Stone duality leads naturally to the idea of locale theory. Quickly said, the idea is that, instead of reasoning with topological spaces, we reason with frames. The two concepts are not completely interchangeable, but the O ⊣ pt adjunction shows that they are close. More: sober spaces form a category that is equivalent to the opposite of that of spatial frames.
Topology without points
It has come to the mind of several mathematicians, from John Isbell to Peter Johnstone, and including Bernhard Banaschewski and others, that one might redo most of topology by looking at frames instead of topological spaces.
The result is sometimes known as pointless topology (a horrible pun), because frames that are not necessarily spatial can be thought of as sober spaces, except that they might lack a few points. In fact, some of those frames, such as the frame of regular open sets of [0, 1], have no point at all, and despite that, have a very rich structure.
If you wish to learn about the theory of locales, let me recommend Picado and Pultr’s excellent book . They do a really great job of presenting the theory as simply as possible, and have proofs that are probably the simplest possible.
Let me also remind you that the adjunction O ⊣ pt between topological spaces and frames is actually an adjunction between the category Top of topological spaces and the opposite of the category Frm of frames and frame homomorphisms. To obtain the right pointless equivalent of Top, we must therefore move to Frmop, the opposite of Frm. That opposite category Loc=Frmop, is called the category of locales.
Hence a locale is just a frame, but a morphism f : L → L’ in Loc should be thought the other way around, as a frame homomorphism from L’ to L.
This inversion of the direction of morphisms is the source of immense confusion. We shall instead reason with frames. Picado and Pultr do the same, and call that dealing with locale theory “mostly covariantly”.
Things that go well with locales
There are many things that work well in the realm of locales. You may have heard of Johnstone’s result that “Tychonoff’s theorem can be proved in the realm of locales without any recourse to the axiom of choice”. This is usually the first thing I hear mentioned when a discussion comes to the matter of locales.
This is true, but, as I will recall later, locale products are not the same as topological products. Also, it is a pretty complicated theorem. But it certainly is a neat result.

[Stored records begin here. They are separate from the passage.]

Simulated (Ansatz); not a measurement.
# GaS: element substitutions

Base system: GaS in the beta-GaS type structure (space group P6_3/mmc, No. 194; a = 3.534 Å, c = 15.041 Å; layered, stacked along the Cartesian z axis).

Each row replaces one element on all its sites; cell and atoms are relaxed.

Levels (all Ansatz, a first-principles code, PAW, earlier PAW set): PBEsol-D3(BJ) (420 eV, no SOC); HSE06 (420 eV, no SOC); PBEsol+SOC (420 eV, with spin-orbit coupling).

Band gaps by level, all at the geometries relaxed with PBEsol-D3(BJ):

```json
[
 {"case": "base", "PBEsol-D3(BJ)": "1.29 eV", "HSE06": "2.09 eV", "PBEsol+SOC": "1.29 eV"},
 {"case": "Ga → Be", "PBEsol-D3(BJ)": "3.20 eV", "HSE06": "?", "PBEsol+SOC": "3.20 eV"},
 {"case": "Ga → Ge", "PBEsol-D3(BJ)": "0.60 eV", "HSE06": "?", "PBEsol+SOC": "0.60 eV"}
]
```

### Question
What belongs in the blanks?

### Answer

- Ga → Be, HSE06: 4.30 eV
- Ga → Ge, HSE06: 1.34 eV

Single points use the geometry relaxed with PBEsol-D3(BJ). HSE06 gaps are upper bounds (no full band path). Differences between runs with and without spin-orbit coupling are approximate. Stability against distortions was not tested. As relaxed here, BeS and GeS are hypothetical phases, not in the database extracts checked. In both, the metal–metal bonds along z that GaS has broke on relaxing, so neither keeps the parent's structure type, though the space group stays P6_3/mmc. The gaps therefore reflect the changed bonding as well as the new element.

Let us look at something simpler: coproducts of locales, i.e., products of frames. They always exist, and the lattice of open sets of a coproduct of topological spaces is exactly the locale coproduct, i.e., the frame product, of the various lattices of open sets involved. In short: O(coproduct of spaces Xi) = frame product of O(Xi). For binary coproducts, this mostly says that an open set of X+Y is just a pair of an open set from X and one from Y.
In general, Loc has all colimits, and O preserves them. The latter part is because O is a right adjoint. The former must be checked by hand. Products of frames are computed componentwise, and equalizers are obtained as subframes, i.e., as subsets of frames that are closed under finite infima and arbitrary suprema: there is no difficulty in doing that verification.
Constructions that are more painful: locale limits
The situation is more painful with limits. Section 8.4.4 of the book is devoted to the case of binary products. This is already complicated: binary products of locales, that is, binary coproducts of frames, are described as a frame of Galois connections. (More general frame coproducts are described by so-called C-ideals: for frames Li, i in I, their coproduct is the set of relations, i.e., of subsets of ∏ Li, that are downwards-closed and separately Scott-closed in each subscript i, with the componentwise ordering.)
Worse is that the O functor does not preserve binary products, that is, O(X x Y) may fail to be the frame coproduct of O(X) and of O(Y). For that, X and Y must not be core-compact, as O(X x Y) = O(X) + O(Y) when X or Y is core-compact (Exercise 8.4.23 in the book). I may one day brace myself and try to explain Johnstone’s counterexample showing that, in general, O(X x Y) and O(X) + O(Y) are not isomorphic.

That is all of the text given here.